Huffington Post (Alexandra Svokos) reports that conservative firebrand David Horowitz spoke at the University of North Carolina, and said (among other things) that “the Muslim Students Association and Students for Justice in Palestine are associated with terrorist organizations” and “intend to ‘kill the Jews, to push them into the sea.’” Muslim students spoke out against those statements, and “began an online campaign called #NotSafeUNC to show how they have felt discriminated against on and around campus.” The Huffington Post article also notes that UNC is near where three Muslim family members were recently killed.
What I found noteworthy, though, was the statement from Ibrahim Hooper, the spokesman for the Council on American-Islamic Relations:
[Anti-Muslim speakers] create a hostile learning environment for Muslim and Arab-American students, and that’s what they’re designed to do. … They’re designed to demonize Muslim and Arab students.

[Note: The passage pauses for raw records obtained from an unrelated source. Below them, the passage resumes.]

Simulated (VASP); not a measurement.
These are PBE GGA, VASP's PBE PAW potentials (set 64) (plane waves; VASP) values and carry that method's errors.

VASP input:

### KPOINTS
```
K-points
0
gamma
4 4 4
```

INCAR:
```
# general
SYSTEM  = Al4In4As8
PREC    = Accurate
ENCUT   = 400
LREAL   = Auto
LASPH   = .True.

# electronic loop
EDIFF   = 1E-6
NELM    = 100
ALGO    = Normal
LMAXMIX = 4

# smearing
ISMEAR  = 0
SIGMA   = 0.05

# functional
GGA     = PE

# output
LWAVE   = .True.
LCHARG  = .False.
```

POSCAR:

“Hostile learning environment,” of course, isn’t just a general term of condemnation — it’s not just calling something “offensive” or “insulting” or even “hate speech.” Rather, a “hostile learning environment” (also known as a “hostile educational environment”) is a legal term of art, referring to something that violates Title VI of the Civil Rights Act or other bans on discrimination in education. Many campus speech and conduct codes, including UNC’s, ban speech or conduct that creates a “hostile environment.” The federal government has stated that speech that creates a hostile environment based on national origin is barred by Title VI. Indeed, CAIR has in the past called for the federal government to investigate allegations of a hostile learning environment.
So the statement is suggesting that, in CAIR’s view, “anti-Muslim speakers” may already violate campus speech codes, and that universities may be under a legal obligation (under Title VI) to exclude such speakers.
Now I think that a public university’s exclusion of anti-Muslim speakers — or, more broadly, speakers that are harshly critical of Islam generally or certain strands in particular — would violate the First Amendment, and Title VI cannot constitutionally be interpreted to require universities (public or private) to exclude such speakers. There is no “hostile learning environment” exception to the First Amendment, and I think cases striking down campus speech codes support that position.
But I thought that it was worth noting that CAIR’s view is different: CAIR seems to think that the force of law — and of campus speech codes — should indeed be used to exclude anti-Muslim speakers from university campuses. That’s good to keep in mind, especially when one considers arguments in favor of speech codes that ban speech that creates a “hostile educational environment.” Political speeches by speakers who are sharply critical of Islam may well be something that people will try to ban under such speech codes.